President Obama will likely discuss “a climate change component” to energy legislation “that caps carbon emissions only from electric utilities” when he meets with a bipartisan group of senators this week. “The idea of a ‘utilities only’ [approach] will also be welcomed,” White House Chief of Staff Rahm Emanuel told the Wall Street Journal, emphasizing that “a wide range of ideas will be discussed.”
A New York Times investigation found a “chasm between the oil industry’s assertions about the reliability of its blowout preventers and a more complex reality.” The probe also revealed that the Minerals Management Service “repeatedly declined to act on advice from its own experts” warning of problems with blind shear rams, a part that could have prevented the Deepwater Horizon disaster had it functioned properly.
BP CEO Tony Hayward is planning to travel to Russia to reassure its president, Dmitry Medvedev, that the mega oil company “is not on the brink of collapse after its spill in the Gulf of Mexico.” Russia provides almost one in four of BP’s barrels of oil. For his part, Medvedev will be meeting with Obama in Washington, D.C. later this week.
Obama will issue new guidelines to “government agencies to stop hiring lobbyists for boards and commissions.” His Office of Management and Budget is expected to write the proposed agency guidelines within 90 days.
As Congress works to finish financial reform this week, “the banking industry is mounting an 11th-hour end run” to weaken the bill. “Industry lobbyists — and sympathetic members of Congress — are pushing for provisions to undercut a central pillar of the legislation, known as the Volcker Rule.” Sen. Scott Brown (R-MA) is one of the leading lawmakers pushing for exemptions to the Volcker Rule.
“Israel on Sunday formally announced an eased blockade of Gaza that could significantly expand the flow of goods overland into the impoverished coastal Palestinian enclave,” winning the praise of U.S. officials. “We think this is a good move, but obviously implementation is key,” one senior American official told the press.
Senate Minority Leader Mitch McConnell (R-KY) “left open the possibility of a Republican filibuster of Supreme Court nominee Elena Kagan” yesterday. Asked about a filibuster on Fox News Sunday, McConnell said, “The option’s open under the Senate procedures.” “We haven’t started the hearings yet, [but] I think some of her views are quite troubling,” he added.

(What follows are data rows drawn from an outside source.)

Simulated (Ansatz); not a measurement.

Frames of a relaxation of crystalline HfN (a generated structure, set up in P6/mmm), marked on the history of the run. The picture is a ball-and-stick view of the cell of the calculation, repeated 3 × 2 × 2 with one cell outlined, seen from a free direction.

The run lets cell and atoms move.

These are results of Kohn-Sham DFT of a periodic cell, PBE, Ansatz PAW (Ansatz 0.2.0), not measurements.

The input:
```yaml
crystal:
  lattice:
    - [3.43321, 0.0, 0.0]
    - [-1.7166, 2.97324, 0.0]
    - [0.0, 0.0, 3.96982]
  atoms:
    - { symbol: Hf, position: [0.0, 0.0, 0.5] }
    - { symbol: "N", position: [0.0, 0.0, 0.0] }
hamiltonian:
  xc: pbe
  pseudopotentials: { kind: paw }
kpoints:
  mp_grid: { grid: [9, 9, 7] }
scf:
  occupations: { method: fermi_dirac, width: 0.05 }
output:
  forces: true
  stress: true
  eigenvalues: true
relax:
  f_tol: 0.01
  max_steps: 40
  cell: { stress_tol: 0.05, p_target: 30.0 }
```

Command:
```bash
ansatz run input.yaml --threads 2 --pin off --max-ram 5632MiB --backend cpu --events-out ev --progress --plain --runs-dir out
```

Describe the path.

Touting Kagan’s nomination, former President Bill Clinton cited his experience in dealing with her when she served on his White House staff. “She was unfailingly meticulous in trying to determine what the law actually is and what the facts actually were,” he said. “She never let whatever feelings she had get in the way of doing that. I think she can be fair.”
And finally: Sarah Palin’s solution for plugging the oil gusher? “Divine intervention.”